The traditional gateway to the north lies at Doncaster in north east England on the river Don. The north began at the point of no return for someone on horseback travelling away from London. With hard riding you could cover the hundred and seventy miles from London to Doncaster in one day. Sir Robert Carey did just this on the 24th of March 1603 when he rode to take news of Queen Elizabeth's death to James of Scotland. Once a traveller went beyond Doncaster there was no returning that day, and the north had begun.

North east England has a different character to the north west. This is in large part due to the main route to the north running through Doncaster and then on through Yorkshire. The historic road to Scotland ran from Stamford to Doncaster, to Scotch Corner, Stainmore and then to Carlisle. Lancashire in the west was bypassed, which resulted in this area becoming isolated. Lancashire was generally quieter and more peaceful, avoiding most of the insurrections that caught up the rest of the north. This fed into the nature of the area. The people were popularly known to be more easy going; the word "softer" has been used. This difference even led some historians to create rather shaky theories about different sets of Vikings influencing the east and the west.

The traditional eclipse of the north west by its more powerful northern neighbour was to change in the eighteenth and nineteenth centuries. The Industrial Revolution took place largely in the north west of England. Manchester was to become the centre of this change, and in the 1840s this city became an international symbol for the new industrial age. At its height Manchester would generate wealth to rival London itself. The complicated social changes that came with industrialisation have roots in this area. Manchester was the scene of the Peterloo Massacre in 1819, when soldiers opened fire on a huge meeting calling for parliamentary reform. Four hundred people were killed. The Labour party came into being In Bradford, north east of Manchester, in 1893. A Bradford labour union sponsored Alderman Ben Tillet in the parliamentary election of 1892. Tillet lost, but the following year Keir Hardy chaired a meeting of labour organisations in Bradford, and set up the Independent Labour Party. The north west also has the beautiful Lake District area which inspired a cultural revolution in the eighteenth and nineteenth centuries. A group of poets and writers centred on Coleridge and Wordsworth created what is known as the Romantic movement. They often wrote about man's relationship with nature, a relationship that the Industrial Revolution forced people to explore.

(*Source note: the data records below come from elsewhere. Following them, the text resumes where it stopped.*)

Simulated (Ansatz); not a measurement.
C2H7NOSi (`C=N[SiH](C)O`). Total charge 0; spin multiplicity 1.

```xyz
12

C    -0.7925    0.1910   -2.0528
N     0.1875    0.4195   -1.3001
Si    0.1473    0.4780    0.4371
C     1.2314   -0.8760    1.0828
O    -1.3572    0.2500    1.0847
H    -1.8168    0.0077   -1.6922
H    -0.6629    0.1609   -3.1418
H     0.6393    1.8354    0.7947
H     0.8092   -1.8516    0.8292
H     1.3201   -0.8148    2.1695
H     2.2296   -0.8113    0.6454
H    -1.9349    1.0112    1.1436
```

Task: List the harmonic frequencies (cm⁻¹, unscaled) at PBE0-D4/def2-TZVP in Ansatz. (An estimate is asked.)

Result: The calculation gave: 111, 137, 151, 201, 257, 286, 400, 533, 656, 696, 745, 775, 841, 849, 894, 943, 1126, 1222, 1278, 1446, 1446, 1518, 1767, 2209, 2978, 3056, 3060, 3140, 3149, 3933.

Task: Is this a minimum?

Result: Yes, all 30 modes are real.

In the 1960s a further cultural revolution centred itself in Liverpool. Young people, and their music became important. The Beatles were the most influential of the bands that came out of Liverpool at that time. The Empire was gone, and the Beatles seemed to look back at their country and find something bigger in the ordinary places of Britain. Penny Lane in Liverpool is not an obviously important place, until you take a walk along it with Penny Lane in mind.